Heh, you got this one absolutely pitch perfect, Mike. Well-deserving of a wider public, why don't you make it one of your Yomiuri pieces?

Just a bit of anthropological history, what you rightly skewer has its antecedents in Ruth Benedict's Chrysanthemum and the Sword, which, while of course dated, is still much better than much of the stuff that came out of the short-lived Culture and Personality school of American cultural anthropology, the most ludicrous of which was Geoffrey Gorer's infant-swaddling hypothesis. In more recent times, the late Edward Hall, among many lesser luminaries in the cross-cultural field, including those who incorporated it into second-language teaching, took up the stereotype mongering torch (not to mention the associated reductionism of geographic and climatic determinism) to perpetuate this elevation of anecdote to explanation.

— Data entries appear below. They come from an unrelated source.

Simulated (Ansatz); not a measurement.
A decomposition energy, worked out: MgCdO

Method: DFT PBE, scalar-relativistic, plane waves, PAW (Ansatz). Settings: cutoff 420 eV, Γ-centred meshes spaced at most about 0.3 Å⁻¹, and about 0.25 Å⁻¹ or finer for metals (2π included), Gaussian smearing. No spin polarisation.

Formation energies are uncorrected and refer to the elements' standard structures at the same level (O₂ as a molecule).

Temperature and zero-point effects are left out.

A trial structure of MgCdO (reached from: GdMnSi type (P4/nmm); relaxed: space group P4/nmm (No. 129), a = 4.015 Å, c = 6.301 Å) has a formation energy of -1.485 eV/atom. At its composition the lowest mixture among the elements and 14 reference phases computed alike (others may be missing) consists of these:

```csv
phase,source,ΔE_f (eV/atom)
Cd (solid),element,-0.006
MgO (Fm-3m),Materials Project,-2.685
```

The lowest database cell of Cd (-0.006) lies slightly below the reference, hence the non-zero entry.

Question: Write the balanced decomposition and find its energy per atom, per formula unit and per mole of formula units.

I recall a colleague taking pains to explain to her students that they didn't have to become Americans to speak English fluently ;)

Hi Walter.

As you know, a number of those early pioneer attempts at cross-cultural research are seen primarily as anachronisms now. I suppose that Hall, for example, was quite revolutionary for his time. Who else had tried to quantify low/high context (a recent topic in my Yomiuri column) or proximetrics in the mid 60's? Likewise, the Boaz school of anthropology, which influenced the Sapir-Whorf hypothesis, seems to hold more historical than research/knowledge value.

EXCEPT, that is, in the good old world of ELT, where Hall's ruminations still seem to hold great currency. Go figure.